The Exponential Moving Average model

class EMAModule:
    """Exponential Moving Average of Fairseq Models"""

    def __init__(self, model, config: EMAModuleConfig, device="cuda" if torch.cuda.is_available() else "cpu", skip_keys=None):
        """
        @param model model to initialize the EMA with
        @param config EMAConfig object with configuration like
        ema_decay, ema_update_freq, ema_fp32
        @param device If provided, copy EMA to this device (e.g. gpu).
        Otherwise EMA is in the same device as the model.
        """

        self.decay = config.ema_decay
        self.model = deepcopy(model)
        self.model.requires_grad_(False)
        self.config = config
        self.skip_keys = skip_keys or set()
        self.fp32_params = {}

        if device is not None:
            logger.info(f"Copying EMA model to device {device}")
            self.model = self.model.to(device=device)

        if self.config.ema_fp32:
            self.build_fp32_params()

        self.update_freq_counter = 0

    def build_fp32_params(self, state_dict=None):
        """
        Store a copy of the EMA params in fp32.
        If state dict is passed, the EMA params is copied from
        the provided state dict. Otherwise, it is copied from the
        current EMA model parameters.
        """
        if not self.config.ema_fp32:
            raise RuntimeError(
                "build_fp32_params should not be called if ema_fp32=False. "
                "Use ema_fp32=True if this is really intended."
            )

        if state_dict is None:
            state_dict = self.model.state_dict()

        def _to_float(t):
            return t.float() if torch.is_floating_point(t) else t

        for param_key in state_dict:
            if param_key in self.fp32_params:
                self.fp32_params[param_key].copy_(state_dict[param_key])
            else:
                self.fp32_params[param_key] = _to_float(state_dict[param_key])
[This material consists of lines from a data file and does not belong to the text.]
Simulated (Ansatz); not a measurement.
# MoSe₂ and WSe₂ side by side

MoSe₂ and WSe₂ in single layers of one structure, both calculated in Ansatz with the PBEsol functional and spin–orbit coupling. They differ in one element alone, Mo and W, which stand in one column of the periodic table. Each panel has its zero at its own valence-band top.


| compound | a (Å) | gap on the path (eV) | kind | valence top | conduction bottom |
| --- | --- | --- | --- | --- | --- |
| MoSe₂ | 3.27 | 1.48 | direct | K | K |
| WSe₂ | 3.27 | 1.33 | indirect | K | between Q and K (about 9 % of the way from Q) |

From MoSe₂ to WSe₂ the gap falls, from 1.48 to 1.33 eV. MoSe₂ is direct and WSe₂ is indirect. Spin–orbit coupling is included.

    def restore(self, state_dict, build_fp32_params=False):
        """Load data from a model spec into EMA model"""
        self.model.load_state_dict(state_dict, strict=False)
        if build_fp32_params:
            self.build_fp32_params(state_dict)

    def set_decay(self, decay):
        self.decay = decay

    def get_decay(self):
        return self.decay

    def _step_internal(self, new_model):
        """One update of the EMA model based on new model weights"""
        decay = self.decay

        ema_state_dict = {}
        ema_params = (
            self.fp32_params if self.config.ema_fp32 else self.model.state_dict()
        )
        for key, param in new_model.state_dict().items():
            if isinstance(param, dict):
                continue
            try:
                ema_param = ema_params[key]
            except KeyError:
                ema_param = (
                    param.float().clone() if param.ndim == 1 else deepcopy(param)
                )

            if param.shape != ema_param.shape:
                raise ValueError(
                    "incompatible tensor shapes between model param and ema param"
                    + "{} vs. {}".format(param.shape, ema_param.shape)
                )

            if "version" in key:
                # Do not decay a model.version pytorch param
                continue

            if key in self.skip_keys:
                ema_param = param.to(dtype=ema_param.dtype).clone()
                ema_params[key].copy_(ema_param)
            else:
                ema_param.mul_(decay)
                ema_param.add_(param.to(dtype=ema_param.dtype), alpha=1 - decay)
            ema_state_dict[key] = ema_param
        self.restore(ema_state_dict, build_fp32_params=False)

    def step(self, new_model):
        self._step_internal(new_model)

    def reverse(self, model):
        """
        Load the model parameters from EMA model.
        Useful for inference or fine-tuning from the EMA model.
        """
        d = self.model.state_dict()
        if "_ema" in d:
            del d["_ema"]

        model.load_state_dict(d, strict=False)
        return model

I’ve adapted the training script here: transformers/examples/pytorch/language-modeling at master · huggingface/transformers · GitHub and was able to see that when I use run_mlm.py I am able to use multiple GPUs without specifying mulit-gpu usage.

I am wondering if this is happening because of the way that I overwrote the compute_loss function in the Trainer. If I comment it out, I can see with nvidia-smi that the models are loaded to multiple gpus, but because of the way my forward function is defined, it will crash.

I would appreciate any guidance in what I’ve done wrong with the overwriting process. Thank you!